Compare the two methods on a grid of spherical harmonic degree and number of points:

[41]:
ydeg = np.array(np.arange(1, 21), dtype=int)
npts = np.array(np.logspace(2, 4, 10), dtype=int)
ratio = np.ones((len(ydeg), len(npts)))
for i in tqdm(range(len(ydeg))):
    for j in range(len(npts)):
        T = TimingTests(ydeg[i], npts[j])
        ratio[i, j] = T.time_fast() / T.time_full()
[42]:
fig, ax = plt.subplots(1, figsize=(8, 6))
im = ax.imshow(
    np.log10(ratio),
    origin="lower",
    extent=(np.log10(npts[0]), np.log10(npts[-1]), ydeg[0], ydeg[-1]),
    vmin=-1,
    vmax=1,
    cmap="RdBu",
    aspect="auto",
)
cb = plt.colorbar(im)
cb.set_ticks([-1, -np.log10(3), 0, np.log10(3), 1])
cb.set_ticklabels(
    [
        r"$10\times\ \mathrm{faster}$",
        r"$3\times\ \mathrm{faster}$",
        r"$\mathrm{equal}$",
        r"$3\times\ \mathrm{slower}$",
        r"$10\times\ \mathrm{slower}$",
    ]
)
ax.set_xticks([2, 3, 4])
ax.set_xticklabels([r"$10^2$", r"$10^3$", r"$10^4$"])
ax.set_yticks([1, 5, 10, 15, 20])
ax.set_yticklabels([r"$1$", r"$5$", r"$10$", r"$15$", r"$20$"])
ax.set_xlabel("length of timeseries")
ax.set_ylabel("spherical harmonic degree")
ax.set_title("SVD trick speed test");
../../_images/notebooks_DimReduce_89_0.png

The SVD trick is slower for low spherical harmonic degree and small timeseries, but it can be much faster if ydeg is high and/or the timeseries has lots of points.

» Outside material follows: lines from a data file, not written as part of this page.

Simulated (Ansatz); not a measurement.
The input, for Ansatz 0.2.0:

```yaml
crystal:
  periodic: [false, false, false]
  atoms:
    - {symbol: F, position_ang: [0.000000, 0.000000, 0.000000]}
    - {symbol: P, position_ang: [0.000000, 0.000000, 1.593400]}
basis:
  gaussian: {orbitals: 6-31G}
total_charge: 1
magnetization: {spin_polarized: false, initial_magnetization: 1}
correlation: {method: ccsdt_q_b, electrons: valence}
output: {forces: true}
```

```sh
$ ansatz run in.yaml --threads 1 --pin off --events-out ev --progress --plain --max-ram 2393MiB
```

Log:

One last point: if we can pre-compute the change of basis matrix (in cases where the inclination is known or fixed), things get much better:

[43]:
ydeg = np.array(np.arange(1, 21), dtype=int)
npts = np.array(np.logspace(2, 4, 10), dtype=int)
ratio = np.ones((len(ydeg), len(npts)))
for i in tqdm(range(len(ydeg))):
    for j in range(len(npts)):
        T = TimingTests(ydeg[i], npts[j])
        ratio[i, j] = T.time_fast_precomp() / T.time_full()
[44]:
fig, ax = plt.subplots(1, figsize=(8, 6))
im = ax.imshow(
    np.log10(ratio),
    origin="lower",
    extent=(np.log10(npts[0]), np.log10(npts[-1]), ydeg[0], ydeg[-1]),
    vmin=-1,
    vmax=1,
    cmap="RdBu",
    aspect="auto",
)
cb = plt.colorbar(im)
cb.set_ticks([-1, -np.log10(3), 0, np.log10(3), 1])
cb.set_ticklabels(
    [
        r"$10\times\ \mathrm{faster}$",
        r"$3\times\ \mathrm{faster}$",
        r"$\mathrm{equal}$",
        r"$3\times\ \mathrm{slower}$",
        r"$10\times\ \mathrm{slower}$",
    ]
)
ax.set_xticks([2, 3, 4])
ax.set_xticklabels([r"$10^2$", r"$10^3$", r"$10^4$"])
ax.set_yticks([1, 5, 10, 15, 20])
ax.set_yticklabels([r"$1$", r"$5$", r"$10$", r"$15$", r"$20$"])
ax.set_xlabel("length of timeseries")
ax.set_ylabel("spherical harmonic degree")
ax.set_title("SVD trick speed test (pre-computed)");
../../_images/notebooks_DimReduce_93_0.png

That’s it for this tutorial. Keep in mind that our trick of sidestepping the SVD computation with a fast linear solve works only in the case of rotational light curves with no limb darkening. As soon as we add limb darkening, transits, or occultations, the compact basis is no longer strictly composed of sines and cosines. We can still do dimensionality reduction, but in these cases we have to perform full SVD, which is slow. But, as we showed above, if we can pre-compute this change of basis matrix, the speed gains may still be huge.